A need for oversight on the 6-lane project


The rationale for the ongoing expansion of Palawan’s main highway into six lanes, a project estimated to cost around P30 billion if completed, has been explained in several pronouncements of provincial officials and the Department of Public Works and Highways. Its goal, ostensibly, is to spur economic growth in the province.

The provincial government, which has been pushing for it, has stated in various media pronouncements that the road project is an integral part of the government’s efforts to open up the province to major markets including the BIMP-EAGA trade region.

The plan includes the construction of roll-on-roll of ports in three strategic areas of the province – Buliluyan in the southern tip of the mainland, the northern tip of El Nido and Coron in the cluster island group of the Calamianes. The ports are supposed to facilitate the entry and exit of goods and encourage cross-border trade with other neighboring countries in the ASEAN. The 6-lane highway is supposed to make the flow of goods through the province smooth and easy. The roro ports are also intended to connect the province’s northern and southern tips by sea.

The concept, to be sure, conforms with an overarching goal outlined in the country’s medium-term development goals, which calls for heavy government spending on infrastructure. The present administration calls it the dawn of a “golden age of infrastructure” as its way of underscoring a core strategy in pump-priming economic growth and improving the lives of the people.

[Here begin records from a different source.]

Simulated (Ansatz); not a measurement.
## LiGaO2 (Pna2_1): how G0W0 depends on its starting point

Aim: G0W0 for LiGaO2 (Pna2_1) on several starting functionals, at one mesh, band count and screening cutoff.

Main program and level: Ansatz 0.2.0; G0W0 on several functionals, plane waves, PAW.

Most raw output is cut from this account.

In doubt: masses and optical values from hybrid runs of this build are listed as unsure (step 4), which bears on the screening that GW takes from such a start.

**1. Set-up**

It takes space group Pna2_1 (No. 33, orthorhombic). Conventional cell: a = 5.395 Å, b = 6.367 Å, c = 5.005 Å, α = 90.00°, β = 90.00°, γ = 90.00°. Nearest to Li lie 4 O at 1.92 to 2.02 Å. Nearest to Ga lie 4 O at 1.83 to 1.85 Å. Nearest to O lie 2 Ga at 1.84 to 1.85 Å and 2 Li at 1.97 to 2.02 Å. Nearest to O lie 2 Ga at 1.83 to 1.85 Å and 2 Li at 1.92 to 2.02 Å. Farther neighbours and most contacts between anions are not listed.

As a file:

Yet, for an infrastructure project of this magnitude – an estimated total project cost of P30 billion, there has been little information available on the specifics and the project.  The DPWH has so far only told media they have a P3 billion funding for the current year to do the six-lane expansion in portions of the mainland. It does seem that the expansion project will be funded in annual tranches depending on how much Congress will be appropriating for it each year. If the current year’s funding is a benchmark, it will take the national government 10 years to complete the road widening project.

The actual road expansion work has faced numerous controversies already. For starters, it does not have an environmental compliance certificate (ECC) from the Department of Environment and Natural Resources (DENR) or a tree cutting permit for the tree stands that will be cut alow the way. There is no estimate on how many trees will be affected by the widening, an information that can only be culled if someone has done an environmental impact study on the project.

Recently, the municipal government of Narra complained that the DPWH destroyed the old trees they had planted along their national road without seeking coordination with them. In Brooke’s Point, the municipality is accusing the contractor undertaking the project of violating local ordinances.

The broad strokes of this so-called superhighway project have not been enough to quite some sectors that have been questioning it from the start. Civil society groups have questioned its identification as a priority for the local government. They have also challenged its economic viability and its impact on the environment.

Such concerns, however, seem to have fallen on deaf ears, as there is no oversight role being exercised by appropriate agencies of the local government, primarily the Provincial Board, on this matter.